I should now officially be down to one project. But I’m not.
Many months ago – I think I first blogged about it last September – I decided to get my WIP problem under control. Seriously under control: I wanted to get down to having only one project on the needles.
My reasons for doing this were many, and I wasn’t sure if I was being ridiculous or perfectionistic in my aims. But now, at the end of April, with a second baby snoozing on my chest, I understand. My life is freaking crazy right now, and is going to stay crazy for the next several months. Knitting is one tiny area of my life in which I have the fantasy of order and control.

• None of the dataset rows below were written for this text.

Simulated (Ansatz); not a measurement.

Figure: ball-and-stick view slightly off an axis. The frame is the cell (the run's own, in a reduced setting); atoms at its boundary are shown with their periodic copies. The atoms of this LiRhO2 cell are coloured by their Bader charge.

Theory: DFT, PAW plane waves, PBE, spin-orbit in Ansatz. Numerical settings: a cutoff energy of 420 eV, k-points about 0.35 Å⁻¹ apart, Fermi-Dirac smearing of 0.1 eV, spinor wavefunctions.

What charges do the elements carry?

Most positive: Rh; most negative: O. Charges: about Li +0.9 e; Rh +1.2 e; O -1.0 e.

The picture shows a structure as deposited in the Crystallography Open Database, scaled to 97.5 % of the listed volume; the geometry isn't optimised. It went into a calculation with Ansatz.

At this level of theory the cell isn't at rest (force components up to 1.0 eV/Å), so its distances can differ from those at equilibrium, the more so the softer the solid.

When knitting made up most of the physically demanding part of my life – in other words, I knit a lot, and my only other major job was graduate school, which allows for a lot of knitting – I could have five or six projects on the go and it still felt manageable. Even when I had just one kid to deal with, I had a surprising amount of down time.
But now? My hands are full. In a delightful way, with no regrets, but very very full. Not just with two kids, but with more cooking, more demanding housework, and other major changes that loom in the near future. Knitting still occupies an important place in my self-care. But to feel like self-care, it has to be rather simple. One project at a time gives me the hope of finishing something in a reasonable span of time, and with the demands on my life, it shouldn’t be too awful complicated. And back in the fall, I had too many projects. And too many big, hard projects. It was starting to feel like work.
To get down to one project, back in the fall I laid myself a progressive scheme. I was still allowed to cast on new projects, but I could only cast on one for every two projects I finished. I cheated more than once – sets of things counted as one project, commissions didn’t really count, and I lumped into one the massive slew of projects I just call “Christmas,” but I made progress.
When I cast off the fourth Blue-footed Booby slipper, my goal was complete. I only had one other project on the go at that point, and that one would be it. Monogamous knitting!
Only one problem. Said project is the Evenstar shawl, and all I have left is the enormous beaded border.
Maybe this goes without saying, but beading is really, really, really fussy. It requires my full attention, and there’s really no stopping in the middle of a row. The rows are really short, but still, they take a good five minutes, and that’s an issue for me right now. I have to be able to drop something at any moment because the baby is crying, or the toddler needs her bum wiped. I can’t really work on Evenstar while either of them is awake without genuinely neglecting them.
Add to that, the project is not really portable, or quickly stopped and started. There’s not just knitting to pull out of the bag, but beads to set up, and put away. One doesn’t really want to leave a strand of 11/0 beads out in this house. Beading in the car is a recipe for trouble, and will make even my iron stomach queasy. And the yarn itself is a singles yarn, already at risk for being worn too much just by the handling of knitting with it. I don’t want to wear it out further by taking it in and out of its bag three times for every repeat – when I work on it, I want to be able to put a good hour into it.
All that to say, this is really the wrong project for my life right now.
I have managed to pick at Evenstar during the last few weeks. There have been a few naptimes when I didn’t feel the need to nap myself, and didn’t have anything else pressing to do, and I managed to do a border repeat while watching TV. I’m too tired in the evenings. Still, I am only up to 13 repeats of the border pattern, out of 54. That’s progress, but not even double what I had before M was born.
After the slippers were done, I struggled with this for a few days. I really do want to finish Evenstar. I don’t want my “Monogamy Project” to fizzle out at “one project left, and also Evenstar.” Also, I do want to knit the other beautiful patterns in the Lord of the Rings series! Is there some way I could do it? Commit to knitting on only Evenstar until it’s done?
Then I realized that such a commitment would mean that there would be times – many many times – when I could theoretically knit something, but because I was only knitting Evenstar, I could not knit. Suddenly my resolve became remarkably soluble.
The pink sheep sweater is begun.
I’m still aiming to do one border repeat on Evenstar per day, though realistically, this might add up to three or four a week. But knitting only Evenstar would get rather close to not knitting much at all.
And that, my friends, would be a dangerous situation for everybody.